Memory Management

Overview

Background
Demand Paging
Process Creation
Page Replacement
Allocation of Frames
Thrashing
Operating System Examples

Background

Why we don’t want to run a program that is entirely in memory

Many code for handling unusual errors or conditions
Certain program routines or features are rarely used
The same library code used by many programs
Arrays, lists and tables allocated but not used

Virtual memory: separation of user logical memory from physical memory

To run a extremely large process: Logical address space can be much larger than physical address space
To increase CPU/resources utilization: higher degree of multiprogramming degree
To simplify programming tasks: Free programmer from memory limitation
To run programs faster: less I/O would be needed to load or swap

Virtual memory can be implemented via

Demand paging (most common)
Demand segmentation: more complicated due to variable sizes

Diagram showing virtual memory that is larger than physical memory

Demand Paging

A page rather than the whole process is brought into memory only when it is needed
- Less I/O needed -> Faster response
- Less memory needed -> More users
Page is needed when there is a reference to the page
- Invalid reference -> abort
- Not-in-memory -> bring to memory via paging
pure demand paging
- Start a process with no page
- Never bring a page into memory until it is required

Notice that a swapper (midterm scheduler) manipulates the entire process, whereas a pager is concerned with the individual pages of a process.

Hardware support

Page Table: a vlid-invalid bit
- 1: page is in memory
- 0: page is not in memory
- initially all bits are set to 0

Page table when some pages are not in main memory

Page Fault

First reference to a page will trap to OS: page-fault trap

OS looks at the internal table (in PCB) to decide
- Invalid reference -> abort
- Just not in memory -> continue
Get an empty frame
Swap the page from disk (swap space) into the frame
Reset page table, valid-invalid bit = 1
Restart instruction

Steps in handling a page fault

Page Replacement

If there is no free frame when a page fault occurs

Swap a frame to backing store
Swap a page from backing store into the frame
Different page replacement algorithms pick different frames for replacement

Demand Paging Performance

Effective Access Time (EAT): (1 – p) x ma + p x pft

p: page fault rate, ma: mem. access time, pft: page fault time

Example: ma = 200ns, pft = 8ms

EAT = (1 - p) x 200 ns + p x 8m = 200ns + 7,999,800 ns x p
Access time is proportional to the page fault rate
If one access out of 1,000 causes a page fault, then EAT = 8.2 microseconds. -> slowdown by a factor of 40
For degradation less then 10%: 220 > 200+ 7,999,800 × p, p < 0.0000025 -> one access out of 399,990 to page fault

Programs tend to have locality of reference

Locality means program often accesses memory addresses that are close together
A single page fault can bring in 4KB memory content
Greatly reduce the occurrence of page fault

Major components of page fault time (about 8 ms)

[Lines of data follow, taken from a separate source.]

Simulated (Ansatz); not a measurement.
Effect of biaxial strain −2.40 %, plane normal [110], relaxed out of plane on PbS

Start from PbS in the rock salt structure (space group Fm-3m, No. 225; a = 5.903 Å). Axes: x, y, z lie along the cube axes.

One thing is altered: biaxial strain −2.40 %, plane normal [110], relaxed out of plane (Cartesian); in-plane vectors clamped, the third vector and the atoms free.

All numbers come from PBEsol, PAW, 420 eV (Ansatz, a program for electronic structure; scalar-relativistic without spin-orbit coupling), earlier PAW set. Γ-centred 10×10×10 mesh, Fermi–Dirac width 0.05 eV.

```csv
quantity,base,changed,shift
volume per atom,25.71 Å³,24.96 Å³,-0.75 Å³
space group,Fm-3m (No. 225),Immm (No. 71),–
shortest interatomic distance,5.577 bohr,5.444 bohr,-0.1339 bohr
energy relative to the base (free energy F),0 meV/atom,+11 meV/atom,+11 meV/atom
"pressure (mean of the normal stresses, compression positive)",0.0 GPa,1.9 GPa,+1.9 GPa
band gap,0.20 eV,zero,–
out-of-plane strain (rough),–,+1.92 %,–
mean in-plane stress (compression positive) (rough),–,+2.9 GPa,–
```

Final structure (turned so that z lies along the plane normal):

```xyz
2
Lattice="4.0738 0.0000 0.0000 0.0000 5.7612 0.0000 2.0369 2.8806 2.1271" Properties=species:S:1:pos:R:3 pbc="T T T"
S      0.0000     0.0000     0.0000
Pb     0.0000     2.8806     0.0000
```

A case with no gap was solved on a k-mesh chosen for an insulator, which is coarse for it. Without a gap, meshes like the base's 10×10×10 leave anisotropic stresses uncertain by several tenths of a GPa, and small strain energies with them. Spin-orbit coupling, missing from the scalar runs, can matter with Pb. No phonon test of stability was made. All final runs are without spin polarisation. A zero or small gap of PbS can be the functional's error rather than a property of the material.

serve the page-fault interrupt
read in the page from disk (most expensive)
restart the process

The 1st and 3rd can be reduced to several hundred instructions. The page switch time is close to 8ms. (There are more detailed steps in the book)

Process Creation

Demand Paging: only bring in the page containing the first instruction
Copy-on-Write: the parent and the child process share the same frames initially, and frame-copy when a page is written
Memory-Mapped Files: map a file into the virtual address space to bypass file system calls (e.g., read(), write())

Copy-on-Write

Allow both the parent and the child process to share the same frames in memory

If either process modifies a frame, only then a frame is copied
COW allows efficient process creation (e.g., fork())
Free frames are allocated from a pool of zeroed-out frames (security reason)
- The content of a frame is erased to 0

Before process 1 modifies page C

After process 1 modifies page C

Memory-Mapped Files

Approach:

MMF allows file I/O to be treated as routine memory access by mapping a disk block to a memory frame
A file is initially read using demand paging. Subsequent reads/writes to/from the file are treated as ordinary memory accesses

Benefit:

Faster file access by using memory access rather than read() and write() system calls
Allows several processes to map the SAME file allowing the pages in memory to be SHARED

Concerns: Security, data lost, more programming efforts

Page Replacement

When a page fault occurs with no free frame

swap out a process, freeing all its frames, or
page replacement: find one not currently used and free it
- Use dirty bit to reduce overhead of page transfers – only modified pages are written to disk

Solve two major problems for demand paging

frame-allocation algorithm: Determine how many frames to be allocated to a process
page-replacement algorithm: select which frame to be replaced

Page Replacement Algorithms

Goal: lowest page-fault rate
Evaluation: running against a string of memory references (reference string) and computing the number of page faults
Reference string: 1, 2, 3, 4, 1, 2, 5, 1, 2, 3, 4, 5
FIFO algorithm
Optimal algorithm
LRU algorithm
Counting algorithm
- LFU
- MFU

FIFO Algorithm

The oldest page in a FIFO queue is replaced

Reference string: 1, 2, 3, 4, 1, 2, 5, 1, 2, 3, 4, 5
3 frames (available memory frames = 3) -> 9 page faults

FIFO page-replacement algorithm a red number means that we have a page fault

Does more allocated frames guarantee less page fault?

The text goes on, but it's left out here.